I. Am. Exhausted. These past six days I have been staying home. I have limited energy and the burst of energy that I do have does not last very long. The absence of energy has brought a deep sense of gratitude for the energy that I had and the energy that at times I wasted. I wrote in a facebook post that “every moment provides a lesson for us to learn,” here are the lessons that I learned from my limited energy.
- You are not willing to go to energy sucking events.
There was a high energy event that I was excited to go to for the past two weeks. I spent all day Saturday resting so I could go. Like a star athlete prepares for a game, I was getting mentally prepared to be in this high energy environment. When the moment arrived to go, I stayed in. While I would have enjoyed the event and could power thorough it, it would have taken a lot more energy then would have been restored had I gone.
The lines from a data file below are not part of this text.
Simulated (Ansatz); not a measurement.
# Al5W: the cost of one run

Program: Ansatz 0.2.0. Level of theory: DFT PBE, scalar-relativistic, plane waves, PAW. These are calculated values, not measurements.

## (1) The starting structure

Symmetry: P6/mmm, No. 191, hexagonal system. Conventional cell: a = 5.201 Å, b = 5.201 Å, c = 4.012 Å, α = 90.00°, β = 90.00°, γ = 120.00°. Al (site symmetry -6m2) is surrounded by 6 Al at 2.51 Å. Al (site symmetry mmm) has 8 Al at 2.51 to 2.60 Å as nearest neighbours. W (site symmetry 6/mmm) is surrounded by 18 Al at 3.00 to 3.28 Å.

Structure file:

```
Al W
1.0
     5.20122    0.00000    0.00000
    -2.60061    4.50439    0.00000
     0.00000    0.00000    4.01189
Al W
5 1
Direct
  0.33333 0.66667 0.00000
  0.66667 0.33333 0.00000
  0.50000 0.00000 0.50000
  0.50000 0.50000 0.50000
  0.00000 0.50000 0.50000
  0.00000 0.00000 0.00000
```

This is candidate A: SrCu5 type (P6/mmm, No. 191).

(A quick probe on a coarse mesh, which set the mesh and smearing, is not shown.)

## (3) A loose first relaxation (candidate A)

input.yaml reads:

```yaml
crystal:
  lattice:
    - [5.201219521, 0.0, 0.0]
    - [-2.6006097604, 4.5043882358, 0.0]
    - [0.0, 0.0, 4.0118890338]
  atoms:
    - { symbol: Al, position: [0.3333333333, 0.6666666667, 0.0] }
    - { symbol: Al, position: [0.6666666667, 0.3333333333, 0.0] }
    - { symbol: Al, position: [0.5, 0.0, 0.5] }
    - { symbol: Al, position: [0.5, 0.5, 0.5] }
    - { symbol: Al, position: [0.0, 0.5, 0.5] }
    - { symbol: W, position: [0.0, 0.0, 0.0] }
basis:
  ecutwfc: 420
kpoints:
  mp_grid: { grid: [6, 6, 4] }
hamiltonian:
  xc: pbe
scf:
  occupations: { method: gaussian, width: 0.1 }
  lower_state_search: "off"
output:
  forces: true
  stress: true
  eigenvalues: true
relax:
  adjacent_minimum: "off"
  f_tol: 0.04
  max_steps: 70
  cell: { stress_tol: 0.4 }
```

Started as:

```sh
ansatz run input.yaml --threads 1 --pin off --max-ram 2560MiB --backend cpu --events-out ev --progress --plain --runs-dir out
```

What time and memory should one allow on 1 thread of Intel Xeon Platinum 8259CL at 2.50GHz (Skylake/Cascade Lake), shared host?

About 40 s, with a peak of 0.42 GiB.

- You are not willing to spend time with energy sucking people.
The high energy event would have brought new people into my life and I love meeting new people. Putting the energy towards being in that space sick, drained me just thinking about it. I like authentic interactions and some high energy events, don’t always allow the space to really connect with people in the way I like connect.
- It becomes clear where you want to spend your energy.
I went to dinner, with a small group of friends, close to home. This group of friends are authentic so I knew any energy I put out, I was get back. And I did! I did not feel tired until I was home.
- You will only meet people have way.
I have often put more energy into relationships both romantic and platonic, then I have gotten out of them. I have put my foot down over the years in this regard and have really let go of some very meaningful friendships because there was more cost then reward. On two different occasions, I was willing to help a friends and meet up with another friend, but only with parameters that leaned towards preserving my energy. I never speak up for myself as much as I have in this condition.
- You loose your filter.
I am always lovingly, honest. Being sick has provided the space for me to be that in a condensed form. I usually speak in metaphors and parables, but being sick has gotten me to speak in terms of “the moral of the story.” I cut out all the meat and get to the point.
- You surrender to your limit.
I have written a few posts about surrender, which hasn’t always been my friend. What I have learned from surrender is that it gets easier. I have not pushed myself to go past my physical limits, because I am listening to my body. When I woke up Saturday, I knew I needed to take it easy. Resting was the logical step. There are a lot of chores and goals that I wanted to check off this week, but my energy will not allow for it. I am surprised that I have been able to accept that getting up and doing one chore is good enough, because that is the best I can do based on my current state of health.
- You appreciate what you can do with limited energy.
Since I have been sick I am surprised with what I have accomplished. I have completed the chores that needed to get done this week.
- You have a deeper appreciation for being.
I have sincerely enjoyed resting and being. I am very goal oriented, so just being and not getting things done has been a challenge. One of my life goals is to be fully present, which has helped me ease up on my type A tendencies. In this case, I have not fought for anything more then to be. In the process, I am gaining a lot of deep spiritual understandings. (This post is one of them.)
- You wonder why you gave up your energy to begin with?
Being alone for long periods of time, in my current state of health, has made me appreciate what I may not normally appreciate had I not been humbled by this moments. A lot of this blog is me questioning our habits and wondering if they help us or hinder us? I have always been mindful of where I put my energy and who I spend my time with, but I don’t always succeed in this regard. This state of being has cut out any gray areas where I may have once faltered. I am thankful for this perspective. In my spiritual growth, I know that to an outsider may feel like a hiccup, it is part of the journey towards my vision.